Album Of The Week

Album Of The Week: Katy Kirby Cool Dry Place

“Eyelids,” the opening track from Katy Kirby’s Cool Dry Place, isn’t much on the surface: a barely-there guitar, tuned to a wistful pitch; a few well-timed piano keys; Kirby’s voice clear as a bell. Its sparseness was a struggle. In a recent interview, Kirby talked about how she wanted to add more to the track in order to make it pop as the first song on her debut album but had to restrain that urge. “It took me a while to realize that you can just stop working on a song,” she said. That doesn’t make it unfinished — it just makes it done.
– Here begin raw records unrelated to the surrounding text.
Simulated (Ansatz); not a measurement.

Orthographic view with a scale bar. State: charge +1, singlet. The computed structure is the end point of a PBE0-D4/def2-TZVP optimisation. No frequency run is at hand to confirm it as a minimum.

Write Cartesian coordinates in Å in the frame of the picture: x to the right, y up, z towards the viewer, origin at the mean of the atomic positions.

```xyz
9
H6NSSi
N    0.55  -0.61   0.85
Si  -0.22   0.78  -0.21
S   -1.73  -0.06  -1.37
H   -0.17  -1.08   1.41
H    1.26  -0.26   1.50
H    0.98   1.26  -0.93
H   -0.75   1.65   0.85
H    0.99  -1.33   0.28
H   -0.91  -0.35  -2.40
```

A willingness to let things go is a guiding principle on Kirby’s first album. She achieves perfection through subtraction; she has learned how to make music that sounds uncomplicated and just works. That’s no small feat. Simplicity can be hard. Cool Dry Place doesn’t call attention to itself, and by not doing so it feels all the more special. This is unhurried and exceedingly clever songwriting. The songs are sweeping in scope but they never feel overbearing; they shimmer with whimsy and hooks, but Kirby’s self-discipline is evident throughout. She starts off minimal and lets the songs escalate from there, building transcendent moments by having them begin in one place and end up somewhere totally different.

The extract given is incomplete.